Judgment, Supreme Court, New York County (Debra A. James, J.), entered August 25, 2008, which, following a jury verdict in defendant’s favor, dismissed the complaint, reversed, on the law, without costs, the judgment vacated, the complaint reinstated and the matter remanded for a new trial.
This personal injury action was brought by a security guard at Lincoln Center, who was operating a large motorized door when part of the mechanism for opening the door—a metal arm—broke off and hit him in the head. The defendant, Door Automation Corp. (DAC), had contracted with Lincoln Center to do repairs, and had repaired the door in question 11 times in the year preceding plaintiff’s accident. Apparently, DAC informed Lincoln Center that the doors were being used to push garbage dumpsters—a practice which put undue force on them, and was causing them to repeatedly break. In its initial repair of the door, DAC manufactured an arm and connector for it. DAC did this by copying the existing components. However, while the connector on the existing door was a shear pin (a device designed to break under excess stress), the manual for this type of door required a “Woodruff key,” which would prevent *402the arm from falling in the event that the connection was broken.
In a prior appeal denying DAC’s summary judgment motion to dismiss as against it, we found issues of fact as to whether DAC’s repairs brought it “within the exception to the rule normally precluding contractual third-party tort liability” (Altamirano v Door Automation Corp., 48 AD3d 308, 309 [2008]).
At the ensuing trial, the court instructed the jury that plaintiff had the burden of proving: “One, that the defendant [DAC], was negligent in performing repair services under its contract with Lincoln Center and that such negligence launched a force or instrument of harm; and, two, that the force or instrument of harm that was launched was a substantial factor in causing plaintiffs injury.” The charge repeated the phrase “launched a force or instrument of harm” several times, despite the fact that this language is a quotation from Mock Co. v Rensselaer Water Co. (247 NY 160, 168 [1928]), a case addressing the appropriate breadth of the zone of tort liability for third-party contractor defendants. On this appeal, plaintiff contends that by repeating the “launched a force or instrument of harm” language throughout its charge, the court confused and misled the jury, precluding its fair consideration of the facts. We agree.

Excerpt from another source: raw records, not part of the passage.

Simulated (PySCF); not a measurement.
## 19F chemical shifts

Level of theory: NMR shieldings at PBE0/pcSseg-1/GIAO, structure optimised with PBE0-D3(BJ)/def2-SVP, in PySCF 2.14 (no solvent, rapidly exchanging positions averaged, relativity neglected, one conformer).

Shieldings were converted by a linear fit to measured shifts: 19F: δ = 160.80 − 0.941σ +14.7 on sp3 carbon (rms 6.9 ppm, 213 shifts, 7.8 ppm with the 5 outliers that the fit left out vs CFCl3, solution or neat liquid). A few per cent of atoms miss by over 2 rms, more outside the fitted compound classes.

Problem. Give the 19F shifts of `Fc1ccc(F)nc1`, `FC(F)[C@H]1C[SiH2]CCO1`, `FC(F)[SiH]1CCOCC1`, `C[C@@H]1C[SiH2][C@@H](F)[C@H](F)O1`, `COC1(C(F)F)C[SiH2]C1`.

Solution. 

The court is required to clearly define for the jury what it must find in order to determine whether there was negligence (see Green v Downs, 27 NY2d 205 [1970]). A charge must be precise, specifically related to the claim of liability, and it must state and outline separately the disputed issues of fact as the nature of the case and the evidence require (id. at 208-209). Here the court’s instructions did not concisely explain, in fact-specific terms, what the jury needed to find in order to determine DAC’s liability for alleged negligent repair work. Instead, it was both misleading and confusing, because the charge included instructions regarding third-party contractors’ tort liability. Because the error precluded the jury’s fair interpretation of the evidence, we remand for a new trial (Ortiz v Kinoshita & Co., 30 AD2d 334, 337 [1968]; Placakis v City of New York, 289 AD2d 551, 552 [2001]). Concur—Gonzalez, P.J., Mazzarelli and Acosta, JJ.